I went to see M Wynn Thomas at the Montgomery Literary festival in Powys. I was there to speak for myself on the following day, but couldn’t resist the opportunity to hear and meet a long-time idol of mine.
My first glimpse of the man himself was surprisingly opaque. He slipped onto the stage in silence, begging more questions than answers; he might’ve been soft or effeminate, tired or underspoken – there was nothing to betray the character of this man whose books are full of unpacked and repackaged ideas on Welsh national and cultural identities. I could only say that he was a small and pleasingly chelonian figure dressed in creams and taupes, carrying a tote bag filled with unbound sheets of printed paper.
I’ve spent weeks reading M Wynn Thomas. I’ve gobbled up as much of this his writing as I can find, particularly that which relates to his friend RS Thomas, the greatest poet of the Twentieth Century. M Wynn Thomas is something of a literary mogul with influence far beyond his role professor of English in the Centre for Research into the English Literature and Language of Wales at Swansea University. He has a profound grasp on the grand intangibles, and while I’m still finding my feet as an observer of Welsh culture, he’s a landmark visible from the Solway shore on a clear day.

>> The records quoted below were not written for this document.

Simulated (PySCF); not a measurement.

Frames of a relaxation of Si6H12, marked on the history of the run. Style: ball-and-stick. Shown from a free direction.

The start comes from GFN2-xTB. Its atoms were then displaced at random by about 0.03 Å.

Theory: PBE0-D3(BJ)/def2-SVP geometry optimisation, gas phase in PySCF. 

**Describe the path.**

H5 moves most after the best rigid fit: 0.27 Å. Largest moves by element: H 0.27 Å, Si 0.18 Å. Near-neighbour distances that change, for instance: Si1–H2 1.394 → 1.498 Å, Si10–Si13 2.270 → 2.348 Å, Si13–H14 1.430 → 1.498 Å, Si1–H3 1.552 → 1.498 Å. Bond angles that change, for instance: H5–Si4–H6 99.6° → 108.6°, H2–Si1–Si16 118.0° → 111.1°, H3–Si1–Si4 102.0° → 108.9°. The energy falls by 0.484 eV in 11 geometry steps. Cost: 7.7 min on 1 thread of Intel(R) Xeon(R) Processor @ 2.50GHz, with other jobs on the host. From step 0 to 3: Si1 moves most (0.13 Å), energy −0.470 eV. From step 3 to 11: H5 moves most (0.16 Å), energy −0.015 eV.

With the old expression “never meet your heroes” ringing in my head, I was certainly conscious that I’m heavily invested in this man, who rustled his beige anorak and looked suspiciously into the room as a small audience settled in; twenty five people, of whom eight were wearing lanyards to suggest they were part of the organising committee. He wasn’t anxious or nervy on the stage; only impatient to start.
He’d come to Montgomery promote his latest book “A History of Wales in Twelve Poems”. I already own a copy but hadn’t managed to make a start on it. Adjusting my ears to better catch that unfamiliar but richly welcome Welsh accent, Wynn Thomas began his talk with a lurching sideways plunge off piste into a discussion about Y Gododdin and orality in older literary traditions. That classic poem represents a cornerstone of Welsh literature, but there’s a neat kicker in the fact that it was written in what is now modern Scotland. It may seem remarkable today, but 6th Century Wales included Southern Scotland, which it called Yr Hên Ogledd – “The old North”.
There’s plenty to unpack in that, not least in how modern nationalist narratives express older Celtic identities. I recently read a biography of Owain Glyndŵr which was at such pains to point out that William Wallace was Welsh that the impression was downright touchy. So when M Wynn Thomas pointedly reclaimed Y Gododdin as Welsh, he did so by shouldering Scotland off the ball.
There’s not much of an ownership dispute here, but it raises some fun questions about whether it’s actually useful to bracket literature according to nation states. Y Gododdin is certainly the oldest Scottish poem in terms of geography, but it was composed in Early Welsh and preserved for five centuries in a uniquely Welsh bardic tradition. Nobody’s seriously trying to deny that Y Gododdin’s Welsh, but it’s worth remembering that the Scottish poet Hugh MacDiarmid caused a stir by recasting aspects of the poem for Scotland in the 1930s.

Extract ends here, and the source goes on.